I have a bit of down time usually aound Thanksgiving and Christmas and try to use the opportunity to catch up on the ever-expanding Netflix queue, and I had a copy of this incredible film sitting on the media console in the TV room for months. And thankfully, I had some time to watch it over Thanksgiving. I have been letting the film roll around and marinate in my head for a while now. When I was a film major in college I had a professor who would turn to us after screenings and ask quickly, "Yes or no?" That initial gut reaction to a piece of art is quite valuable but it was also interesting to see how that initial reaction could certainly change upon discussing and interpreting the film. But it is lovely when an initial "Yes" mellows and turns into an enthusiastic "YES." Such is the case for me with this glorious film written and directed by Charlie Kaufman (he wrote "Being John Malkovich," "Adaptation," and "Eternal Sunshine of the Spotless Mind").
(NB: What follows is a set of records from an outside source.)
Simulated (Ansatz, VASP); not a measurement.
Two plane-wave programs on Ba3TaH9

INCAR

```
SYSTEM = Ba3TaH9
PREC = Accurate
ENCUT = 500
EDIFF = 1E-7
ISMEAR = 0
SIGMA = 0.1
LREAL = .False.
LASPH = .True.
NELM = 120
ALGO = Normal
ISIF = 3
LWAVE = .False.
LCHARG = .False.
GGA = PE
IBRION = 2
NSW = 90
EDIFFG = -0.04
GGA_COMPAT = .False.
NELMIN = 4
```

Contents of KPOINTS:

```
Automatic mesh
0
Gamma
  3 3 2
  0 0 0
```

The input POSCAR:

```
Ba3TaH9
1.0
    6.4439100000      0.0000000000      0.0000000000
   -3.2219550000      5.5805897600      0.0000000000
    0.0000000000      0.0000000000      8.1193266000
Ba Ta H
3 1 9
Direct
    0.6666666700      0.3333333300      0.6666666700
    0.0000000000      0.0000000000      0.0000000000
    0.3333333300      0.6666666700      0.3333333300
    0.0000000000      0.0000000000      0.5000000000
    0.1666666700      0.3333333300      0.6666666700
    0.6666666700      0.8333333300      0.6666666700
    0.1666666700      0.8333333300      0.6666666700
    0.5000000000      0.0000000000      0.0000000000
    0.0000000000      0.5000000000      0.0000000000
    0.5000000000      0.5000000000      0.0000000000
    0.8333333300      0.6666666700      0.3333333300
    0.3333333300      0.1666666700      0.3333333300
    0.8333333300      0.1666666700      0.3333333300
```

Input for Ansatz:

Kaufman is clearly an auteur; even when he was writing and not directing past projects, his style was remarkably unique. He concerns himself with utterly humanistic matters which reverberate with all of our lives: issues of time, mortality, and relationships are told in an often dream-like way that recalls some of the tenets of Jungian psychology. His stories end up having the texture of a dream, and after I saw "Synecdoche, New York," I felt like I was haunted by something that had churned through my subconscious.
The title of the film is a bit complicated to convey. Our story begins in Schenectady, New York, and moves to New York City and Berlin, but a synecdoche (sigh-NECK-duh-key) is a figure of speech, from a Greek word which means "simultaneous understanding." As a figure of speech, a synecdoche is often compared to a metaphor, and in this way, we understand that the film can be a metaphor in part or whole. But a synecdoche is even closer to a figure of speech called a metonymy in which a word is replaced by one closely related to the original. This is a very important point since much of the film involves realities within realities and people being played by actors who are in turn being played by actors. There is the sense of being removed while still participating.
Philip Seymour Hoffman is Caden Cotard, a small time theater director who, in an apparent effort to exert some kind of control over his life, or life in general--no, in order to understand life, he writes and stages a mind-bogglingly large scale theatrical piece in which he constructs a life-size replica of New York City inside an enormous warehouse which is itself in New York City (it is dream logic, don't try to understand). He writes the play of his actual life. He has an ex-wife, a daughter, a girlfriend, and a second wife. We watch him suffer many a bizarre and strange illness but, like the people in his life, they come and go like dream events in this spectacular piece of art peppered with some breathtaking moments of magic realism. At once a psychological study, an existential comment about how life rolls us in its waves (it charts the ebbs and flows of the often puzzling feeling of what it is to be alive), and a touching unrequited love story (not so much unrequited as much as simply not having the love one feels fit anywhere), this is a film that needs to be absorbed and felt, like a dream. The more time goes by, the more value I find in it. I don't want to say any more than this since you deserve to have the experience of feeling the profound narrative fresh.
Recommend? YES. This is ultimately a transcendent film.